From mboxrd@z Thu Jan  1 00:00:00 1970
From: Douglas Gilbert <dougg@torque.net>
Subject: Re: Mid-layer handling of NOT_READY conditions...
Date: Sun, 30 Jan 2005 12:33:40 +1000
Message-ID: <41FC4784.8060905@torque.net>
References: <1106954650.9862.61.camel@plap> <1106977566.9862.102.camel@plap> <1107017081.4535.29.camel@mulgrave> <20050129193421.GA7573@us.ibm.com>
Reply-To: dougg@torque.net
Mime-Version: 1.0
Content-Type: text/plain; charset=us-ascii; format=flowed
Content-Transfer-Encoding: 7bit
Return-path: <linux-scsi-owner@vger.kernel.org>
Received: from borg.st.net.au ([65.23.158.22]:63663 "EHLO borg.st.net.au")
	by vger.kernel.org with ESMTP id S261631AbVA3CdX (ORCPT
	<rfc822;linux-scsi@vger.kernel.org>);
	Sat, 29 Jan 2005 21:33:23 -0500
In-Reply-To: <20050129193421.GA7573@us.ibm.com>
Sender: linux-scsi-owner@vger.kernel.org
List-Id: linux-scsi@vger.kernel.org
To: Patrick Mansfield <patmans@us.ibm.com>
Cc: James Bottomley <James.Bottomley@SteelEye.com>, Andrew Vasquez <andrew.vasquez@qlogic.com>, SCSI Mailing List <linux-scsi@vger.kernel.org>

Patrick Mansfield wrote:
> On Sat, Jan 29, 2005 at 10:44:41AM -0600, James Bottomley wrote:
> 
>>On Fri, 2005-01-28 at 21:46 -0800, Andrew Vasquez wrote:
>>
>>>Returning back DID_IMM_RETRY for these 'transport' related conditions
>>>would of course help in this issue -- but at the same time bring with it
>>>several side-effects which may not be desirable.
>>>
>>>So, beyond this particular circumstance, what would be considered a
>>>'proper' return status for this type of event? 
>>
>>Well, the correct return, since this is a condition from the storage, is
>>simply the check condition and the sense code (rather than having the
>>driver interpret it).
> 
> 
> But the transport hit a failure, not the storage device.
> 
> I thought Andrew hit this sequence:
> 
> 	- pull / replace cable
> 
> 	- IO resumes but gets NOT_READY (the device could be logging back
> 	  into the fibre or such)
> 
> 	- a FC transport problem is hit, DID_BUSY_BUSY is returned, but
> 	  scmd->retries has already been exhausted by the NOT_READY
> 
> Did I misread something?

Patrick,
I was also thinking of commenting on this. It depends on
where the failure is:
   a) between the device server (target) and a logical unit (lu)
   b) in the service delivery subsystem between the
      initiator (port) and the target (port).

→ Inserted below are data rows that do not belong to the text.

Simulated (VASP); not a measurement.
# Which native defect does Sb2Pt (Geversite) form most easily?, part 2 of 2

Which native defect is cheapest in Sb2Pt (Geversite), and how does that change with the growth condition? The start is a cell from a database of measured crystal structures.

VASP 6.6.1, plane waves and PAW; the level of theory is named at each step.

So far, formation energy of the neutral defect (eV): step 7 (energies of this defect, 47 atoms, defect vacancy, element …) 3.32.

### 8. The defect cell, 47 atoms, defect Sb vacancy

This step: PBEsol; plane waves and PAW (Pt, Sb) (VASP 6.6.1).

James's explanation covers case a) (i.e. the device server
should constuct appropriate sense data and a SCSI status
in response to the current and future SCSI commands.
In case b) the reponse is transport dependent.
For example, in the case of SAS there are two further
situations:
    1) the failure occurs on a direct connect between the
       initiator (port) and the target (port) [e.g. between
       a HBA port and a target port on a disk].
       Then a low level state machine (phy/link layer) on
       the HBA will notice the problem
    2) the failure occurs between an expander and an end
       device (e.g. a tape drive). Then the expander issues
       a BROADCAST(CHANGE) link layer primitive which the
       initiator(s) will receive. In reponse to this the
       initiator(s) should do another discovery process
       to find the new topology (via SMP).

Also both of these situations are detected in real time
(more or less), not when the next command is issued.
New SCSI commands will fail relatively quickly when
the SAS HBA fails to open a connection to the target.
SCSI commands "in flight" to an effected target should
trigger connection timeouts in the initiator.

Doug Gilbert